Jan. 25 (Bloomberg) -- U.S. stocks rose, giving the Standard & Poor’s 500 Index its longest winning streak since 2004, as Starbucks Corp. and Procter & Gamble Co. reported increased profit and German business confidence beat forecasts.
Starbucks, the world’s largest coffee-shop operator, advanced 4.1 percent. Procter & Gamble, the biggest consumer-products maker, climbed 4 percent as it also raised its 2013 earnings forecast. Halliburton Co. jumped 5.1 percent as profit exceeded estimates. Apple Inc. surrendered the title of the world’s most-valuable company to Exxon Mobil Corp. as the iPhone maker slumped 2.4 percent.

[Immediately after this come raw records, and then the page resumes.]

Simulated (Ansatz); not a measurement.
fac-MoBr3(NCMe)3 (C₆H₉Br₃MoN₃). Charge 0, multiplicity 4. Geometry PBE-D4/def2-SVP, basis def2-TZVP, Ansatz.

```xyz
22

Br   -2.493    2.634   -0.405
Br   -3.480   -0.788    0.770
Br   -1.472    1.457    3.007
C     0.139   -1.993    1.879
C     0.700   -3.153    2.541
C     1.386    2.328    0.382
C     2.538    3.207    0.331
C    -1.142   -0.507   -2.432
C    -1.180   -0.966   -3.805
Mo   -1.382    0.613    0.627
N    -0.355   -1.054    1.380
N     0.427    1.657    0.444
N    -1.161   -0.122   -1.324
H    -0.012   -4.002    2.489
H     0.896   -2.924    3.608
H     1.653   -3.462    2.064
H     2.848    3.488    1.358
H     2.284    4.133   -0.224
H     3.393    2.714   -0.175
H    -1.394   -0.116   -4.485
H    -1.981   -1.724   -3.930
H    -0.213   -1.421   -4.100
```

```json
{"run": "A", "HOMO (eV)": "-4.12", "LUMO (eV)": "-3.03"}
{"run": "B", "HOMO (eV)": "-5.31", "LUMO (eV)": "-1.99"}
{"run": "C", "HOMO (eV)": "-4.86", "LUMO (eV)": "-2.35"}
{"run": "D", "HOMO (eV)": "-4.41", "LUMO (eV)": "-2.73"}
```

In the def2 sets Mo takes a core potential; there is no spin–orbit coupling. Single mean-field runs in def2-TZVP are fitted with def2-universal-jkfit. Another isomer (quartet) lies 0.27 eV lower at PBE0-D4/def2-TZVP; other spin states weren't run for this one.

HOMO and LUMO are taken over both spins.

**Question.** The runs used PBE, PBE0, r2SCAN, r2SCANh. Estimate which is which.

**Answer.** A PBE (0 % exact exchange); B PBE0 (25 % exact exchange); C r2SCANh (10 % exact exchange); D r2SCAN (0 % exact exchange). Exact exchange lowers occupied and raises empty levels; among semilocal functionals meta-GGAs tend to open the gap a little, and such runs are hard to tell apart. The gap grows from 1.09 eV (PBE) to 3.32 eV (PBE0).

The S&P 500 added 0.5 percent to 1,502.96 in New York. The benchmark gauge closed above 1,500 for the first time since December 2007 and gained for eight straight days, the longest string of advances since November 2004. The Dow Jones Industrial Average gained 70.65 points, or 0.5 percent, to 13,895.98 today. About 6.3 billion shares traded hands on U.S. exchanges today, in line with the three-month average.
“Day to day, it is earnings-driven at this point,” Tom Wirth, who helps manage $1.6 billion as senior investment officer for Chemung Canal Trust Co., in Elmira, New York, said by telephone. “There’s a point in time where the market has gone up for so long, so much, that it’s got to take some period of time to consolidate those gains before it goes again.”
The S&P 500 climbed for the fourth straight week, advancing 1.1 percent since Jan. 18. The measure failed to close above 1,500 yesterday after surpassing that level intraday.
The benchmark index has more than doubled from a 12-year low in 2009 as corporate earnings have increased for three years and the Federal Reserve expanded its bond purchases to keep interest rates low to spur growth. The S&P 500 is about 4 percent below its all-time high of 1,565.15 set in October 2007.
Stocks rose today as German business confidence increased more than forecast in January, adding to signs that Europe’s largest economy is recovering. The European Central Bank said banks will next week repay more of its emergency three-year loans than economists forecast, in another sign the euro region’s debt crisis is abating. Equities briefly pared gains as data showed purchases of new U.S. homes unexpectedly dropped in December.
Earnings exceeded projections at about 76 percent of the 147 companies in the S&P 500 that have released results so far in this reporting season, while 67 percent topped sales estimates, according to data compiled by Bloomberg. Analysts are turning more optimistic, boosting their projections for fourth-quarter profit growth to 4 percent from 2.9 percent at the beginning of the month, the data show.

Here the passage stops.